The recent bankrupt act provides that, in case of bankruptcy, no distress made after act of bankruptcy shall be available for more than a year's rent, but the landlord may prove for the excess. 1 Geo. IV. c. 16, 74; and see ante, 2 book, 473.

For the protection of landlords, by the 56 Geo. III. c. 50, no sheriff or other officer shall carry off, or sell, or dispose of, for the purpose of being carried off from any lands, any straw, chaff, turnips, in any case, nor any hay or other produce which, according to any covenant or written agreement, ought not to be so carried off, provided notice be given to the sheriff of the existence of such covenant; but, by third section, the sheriff may sell on condition of such crops being consumed on the land. The sixth section provides that landlords shall not distrain for rent on the purchasor of any such crops sold according to third section, nor on articles or cattle, &c. employed for the purpose of consuming such crops.-CHITTY.

9

But this doctrine is contrary to Sayer Rep. 139. 2 Keb. 596. Cro. Eliz. 596. Co. Litt. 47, a. Roll. Abr. Distress, A. pl. 4; and was expressly overruled in 6 Term R. 138, on the ground that the distraining a horse as damage-feasant whilst any person is riding him would perpetually lead to a breach of the peace. And it has been held that nets or ferrets cannot be taken damage-feasant in a warren if they are in the hands of the person using them. Harg. Co. Litt. note 13. Cro. Eliz. 550. So a loom cannot be distrained while in the hands of the weaver, (Willes, 517,) nor wearing-apparel if in actual use; but if put off, though only for the purpose of repose, it is liable to be distrained. 1 Esp. Rep. 206. Peake's Rep. 36, S. C.-CHITTY.
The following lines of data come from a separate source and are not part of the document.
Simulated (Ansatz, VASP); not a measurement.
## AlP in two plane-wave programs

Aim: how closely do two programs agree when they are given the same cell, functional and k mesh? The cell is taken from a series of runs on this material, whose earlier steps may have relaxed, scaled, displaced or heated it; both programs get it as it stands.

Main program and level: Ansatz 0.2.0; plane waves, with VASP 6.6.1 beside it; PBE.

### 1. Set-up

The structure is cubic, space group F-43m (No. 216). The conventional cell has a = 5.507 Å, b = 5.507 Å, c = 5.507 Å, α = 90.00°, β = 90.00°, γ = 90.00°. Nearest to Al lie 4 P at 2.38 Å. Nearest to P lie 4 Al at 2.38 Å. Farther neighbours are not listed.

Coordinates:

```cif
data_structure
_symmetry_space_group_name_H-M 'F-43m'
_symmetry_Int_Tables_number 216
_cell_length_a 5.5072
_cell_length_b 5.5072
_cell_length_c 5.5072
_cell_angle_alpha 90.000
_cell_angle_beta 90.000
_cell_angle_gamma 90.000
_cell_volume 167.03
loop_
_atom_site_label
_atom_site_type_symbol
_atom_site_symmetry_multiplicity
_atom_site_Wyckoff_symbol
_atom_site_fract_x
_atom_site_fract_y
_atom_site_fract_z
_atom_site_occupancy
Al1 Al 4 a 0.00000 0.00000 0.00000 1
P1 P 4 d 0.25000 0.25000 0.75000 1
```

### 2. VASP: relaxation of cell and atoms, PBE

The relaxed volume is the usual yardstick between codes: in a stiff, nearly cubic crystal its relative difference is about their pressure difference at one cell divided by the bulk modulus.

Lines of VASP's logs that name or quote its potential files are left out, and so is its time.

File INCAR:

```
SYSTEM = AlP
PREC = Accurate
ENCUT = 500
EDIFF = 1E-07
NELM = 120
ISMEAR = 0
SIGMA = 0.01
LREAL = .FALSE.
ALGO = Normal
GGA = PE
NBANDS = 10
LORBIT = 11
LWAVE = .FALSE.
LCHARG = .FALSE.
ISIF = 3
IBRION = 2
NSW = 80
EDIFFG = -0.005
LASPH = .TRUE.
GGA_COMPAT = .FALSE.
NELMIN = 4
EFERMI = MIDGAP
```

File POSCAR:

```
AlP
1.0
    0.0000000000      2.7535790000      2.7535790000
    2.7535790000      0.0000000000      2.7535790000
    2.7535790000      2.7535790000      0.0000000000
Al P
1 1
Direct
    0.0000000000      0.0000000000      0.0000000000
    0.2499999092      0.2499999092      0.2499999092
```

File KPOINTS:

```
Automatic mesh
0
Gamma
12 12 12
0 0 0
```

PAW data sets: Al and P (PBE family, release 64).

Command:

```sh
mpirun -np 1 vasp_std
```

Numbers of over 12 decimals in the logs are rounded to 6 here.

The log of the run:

10 As to this exception in favour of trade, see Gilb. Dist. by Hunt, 39: so cattle and

generally speaking, whatever goods and chattels the landlord finds upon the premises, whether they in fact belong to the tenant or a stranger, are distrainable by him for rent: for otherwise a door would be open to infinite frauds upon the landlord; and the stranger has his remedy over by action on the case against the tenant, if by the tenant's default the chattels are distrained so that he cannot render them when called upon." With regard to a stranger's beasts which are found on the tenant's land, the following distinctions are, however, taken. If they are put in by consent of the owner of the beasts, they are distrainable immediately afterwards for rent-arrere by the landlord.(u) So also if

(*) Cro. Eliz. 549.

goods of a guest at an inn are not distrainable for rent, but a chariot or horses standing at livery are not exempt. 2 Burr. 1498. Mr. Sergt. Williams, in 2 Saund. 290, n. 7, suggests that it should seem that at this day a court of law would be of opinion that cattle belonging to a drover being put into ground, with the consent of the occupier, to graze only one night on their way to a fair or market, are not liable to the distress of the landlord for rent; and lord Nottingham intimated the same opinion in 2 Vern. 130; and Mr. Christian, in his edition, has the following note of a decision to the same effect:-"Cattle driven to a distant market, and put into land to rest for one night, cannot be distrained for rent by the owner of the land, such protection being absolutely for the public interest." Tate vs. Gleed, C. P. Hil. 24 Geo. ÎII. Gilb. Dist. by Hunt, 47. It was before held that cattle going to London, and put into a close, with the consent of the landlord and leave of the tenant, to graze for a night, might be distrained by the landlord for rent, (3 Lev. 260. 2 Vent. 50. 2 Lutw. 1161;) but the owner of the cattle was afterwards relieved in equity on the ground of fraudulent connivance and concealment of the demand for rent by the landlord, and he was decreed to pay all costs both of law and equity. 2 Vern. 129. Prec. Ch. 7. Gilb. Dist. by Hunt, 47. As courts of law now take notice of fraud, as well as courts of equity, when it can be fully proved, there would now be the same result at law.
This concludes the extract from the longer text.